Asynchronous Pytorch Distributed Checkpoint save with optimized FileSystemWriter
State dict saver for PyT Distributed format allowing asynchronous save.
- class nvidia_resiliency_ext.checkpointing.async_ckpt.state_dict_saver.CheckpointMetadataCache[source]
Bases:
object
Cache of metadata for checkpoint saving.
This class maintains a cache of metadata used during distributed checkpoint saving operations. It stores various components of the save plan and metadata to optimize subsequent checkpoint saves by avoiding redundant planning and metadata generation when the checkpoint structure remains consistent across iterations.
The cache stores: - cached_central_plan: The aggregated global save plan from all ranks - cached_local_plan: The local save plan describing how the local state_dict is written - cached_global_metadata: The global metadata (only held by the coordinator rank) - validated_cache_reuse: Flag indicating if checkpoint structures are consistent - validated_loaded_metadata_reuse: Flag indicating the metadata loaded from the prev checkpoint
is validated to reuse, which skips all metadata communications
loaded_all_plans: Cached local plans from the previous checkpoint’s metadata file
This caching mechanism helps optimize checkpoint saving by: 1. Avoiding redundant planning when checkpoint structures are consistent 2. Reusing global metadata when possible 3. Enabling decentralized planning when supported by the planner and storage writer
- get_cache_metadata()[source]
Retrieves the cached metadata components.
This method returns a tuple containing the cached central plan, local plan, cache reuse validation, and all local plans from the previous checkpoint’s metadata file.
- get_metadata_caching_status()[source]
Retrieves the current caching status
This function returns the current caching status of the checkpoint metadata
- prepare_save_state_dict_ret(rank, coordinator, save_state_dict_ret)[source]
Prepares the save state dict return value based on the cached metadata.
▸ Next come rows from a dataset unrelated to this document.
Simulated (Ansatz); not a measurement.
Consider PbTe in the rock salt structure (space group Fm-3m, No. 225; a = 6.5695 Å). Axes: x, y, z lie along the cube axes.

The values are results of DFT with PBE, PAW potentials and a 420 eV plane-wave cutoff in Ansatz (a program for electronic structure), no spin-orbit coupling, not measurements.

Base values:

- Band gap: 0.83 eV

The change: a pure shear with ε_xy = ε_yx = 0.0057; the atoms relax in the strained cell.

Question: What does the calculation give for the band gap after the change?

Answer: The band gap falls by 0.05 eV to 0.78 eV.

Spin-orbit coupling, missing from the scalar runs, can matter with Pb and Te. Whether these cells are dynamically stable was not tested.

This method checks if the global metadata can be reused from the previous checkpoint. If so, it updates the save state dict return value with the cached global metadata.
- Parameters:
rank (int) – The rank of the current process
coordinator (int) – The coordinator rank
save_state_dict_ret (Tuple[FileSystemWriterAsync, Union[Metadata, None]]) – The return value of the save state dict
- Returns:
The updated save state dict return value with the cached global metadata if it can be reused.
- Return type:
Tuple[FileSystemWriterAsync, Union[Metadata, None]]
- set_cache_metadata(central_plan, local_plan, global_md_verify_reuse)[source]
Sets the cached metadata and updates the cache flags.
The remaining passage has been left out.